Book covers may be especially important when it comes to the classics. After all, many of us have a general sense of, if not a thorough familiarity with, the contents within. Perhaps more than anything else, these covers show what matters to prospective buyers. Two centuries of Jane Austen’s “Pride and Prejudice” are particularly revealing about the novel’s broad and sustained popular reach. (A slide show of a dozen different covers for the novel can be found here.) Reprintings not only chart the public reception of a writer who, next to Shakespeare, may be the most popular in the English language; their wide-ranging cover art also provides snapshots of both this classic novel and the modern book.
In the 19th century, a book could be purchased in assorted colors of cloth bindings, with or without gold stamping, beveled boards or gilt edges. Today, publishers desperate to retain printed-book readers are reviving gift editions of the Victorian era, when titles appeared in varied formats and at different prices.
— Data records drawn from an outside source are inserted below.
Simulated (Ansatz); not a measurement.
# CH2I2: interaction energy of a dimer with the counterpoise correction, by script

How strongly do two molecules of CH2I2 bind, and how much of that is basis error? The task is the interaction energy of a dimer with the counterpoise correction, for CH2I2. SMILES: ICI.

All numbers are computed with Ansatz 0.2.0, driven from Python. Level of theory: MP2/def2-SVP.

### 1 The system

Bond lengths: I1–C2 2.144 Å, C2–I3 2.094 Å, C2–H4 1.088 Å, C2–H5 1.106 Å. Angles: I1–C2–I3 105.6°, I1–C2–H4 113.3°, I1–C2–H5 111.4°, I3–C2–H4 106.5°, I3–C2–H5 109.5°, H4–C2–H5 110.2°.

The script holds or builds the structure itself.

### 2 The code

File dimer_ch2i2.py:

Although “Pride and Prejudice” continues to circulate in the somber black associated with Penguin Classics, especially in classrooms, the novel has recently been reissued in a dazzling array of colorful outfits. In 2009, Penguin began offering “Pride and Prejudice” in a designer-cloth hardback, which decorative retailers like Anthropologie sold as home décor. That same text also appeared in a “couture inspired” jacket, complete with deckle edges and French flaps to use as bookmarks. And it is now available in bright scarlet leatherette, with a decorative A on the cover, in a hat tip to “traditional” type design. This is just a small sampling of the many refashioned editions of the novel by different publishers over the last 200 years.